Question

This is a bit unusual situation. I try to explain the background

A big commercial company (I cannot say which) have IP for a framework they don't maintains for years. The framework have still many frustrated users that want progress.

I have successfully started a dialog with the company and suggested that they released it as opensource. They refused and say it is not possible due to business requirements. But they could release the source to Github to paying customers as a service for them. This means that customers can also commit changes to the repository.

But the problem is the IP. The company wants to keep full IP both for the original code and all future changes. I don't think many developers commit changes with that conditions. It would feel like working for free for a commercial company. Work for free in an opensource project is a completely different thing.

So my question

Is it possible with Git or any other software to keep original source in one place and changes on another? If it is technically possible then it would be easier to let them keep the IP for the original source and let them release the IP for the changes.

Edit 1

So the requirement for the change-repository is that users that have only access to that can not rebuild the full source. You must also have access to orginal-repository.

Was it helpful?

Solution

You might try with Gerrit, please have a look there: Andorid Code Review

Everyone is allowed to cherry-pick particular changes and apply them as a patches. Changes are stored in a non-standard Git reference directory (refs/changes) and with Gerrit's access right module you can easily control access to it.

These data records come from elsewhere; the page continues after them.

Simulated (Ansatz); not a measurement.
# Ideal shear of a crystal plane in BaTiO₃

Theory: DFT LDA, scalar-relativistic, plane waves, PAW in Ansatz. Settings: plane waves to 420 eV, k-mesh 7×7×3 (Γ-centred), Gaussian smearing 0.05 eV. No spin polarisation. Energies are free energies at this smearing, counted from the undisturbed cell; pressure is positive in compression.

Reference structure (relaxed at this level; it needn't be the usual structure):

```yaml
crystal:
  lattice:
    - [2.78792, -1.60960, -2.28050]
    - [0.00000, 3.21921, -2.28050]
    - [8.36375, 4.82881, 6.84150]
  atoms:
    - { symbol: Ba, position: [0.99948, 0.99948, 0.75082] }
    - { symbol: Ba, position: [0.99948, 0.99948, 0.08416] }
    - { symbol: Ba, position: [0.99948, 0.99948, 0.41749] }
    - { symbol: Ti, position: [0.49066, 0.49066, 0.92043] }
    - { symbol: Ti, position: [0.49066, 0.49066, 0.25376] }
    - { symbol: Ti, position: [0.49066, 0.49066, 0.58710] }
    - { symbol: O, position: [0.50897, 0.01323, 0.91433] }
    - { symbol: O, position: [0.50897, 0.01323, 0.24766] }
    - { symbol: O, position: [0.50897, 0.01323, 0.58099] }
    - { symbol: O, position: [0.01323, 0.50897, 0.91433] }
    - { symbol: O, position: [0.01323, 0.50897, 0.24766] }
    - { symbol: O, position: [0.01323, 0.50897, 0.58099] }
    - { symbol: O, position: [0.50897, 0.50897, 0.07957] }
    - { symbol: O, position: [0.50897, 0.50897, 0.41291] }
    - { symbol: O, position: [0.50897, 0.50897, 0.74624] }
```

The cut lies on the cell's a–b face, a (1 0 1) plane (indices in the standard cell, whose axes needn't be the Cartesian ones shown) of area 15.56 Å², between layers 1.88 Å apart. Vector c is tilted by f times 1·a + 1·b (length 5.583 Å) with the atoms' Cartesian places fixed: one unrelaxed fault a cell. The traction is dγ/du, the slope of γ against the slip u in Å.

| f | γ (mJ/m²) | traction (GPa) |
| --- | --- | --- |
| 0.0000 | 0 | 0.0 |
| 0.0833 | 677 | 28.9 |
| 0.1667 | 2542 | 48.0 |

So, in short, with Gerrit you might define 3 user groups:

  • people having full access to the IP secured repository
  • people having access only to the changes (so they are allowed to cherry-pick)
  • people having access to both (if needed)

OTHER TIPS

Is it possible with Git or any other software to keep original source in one place and changes on another?

Perhaps I'm misreading the question, but this seems like it can be done very easily using two separate git repos -- one for the original source, and one for whatever changes are made moving forward with the codebase.

You can keep these remote repos in separate locations, with possibly different access restrictions, so they don't ever interfere with each other.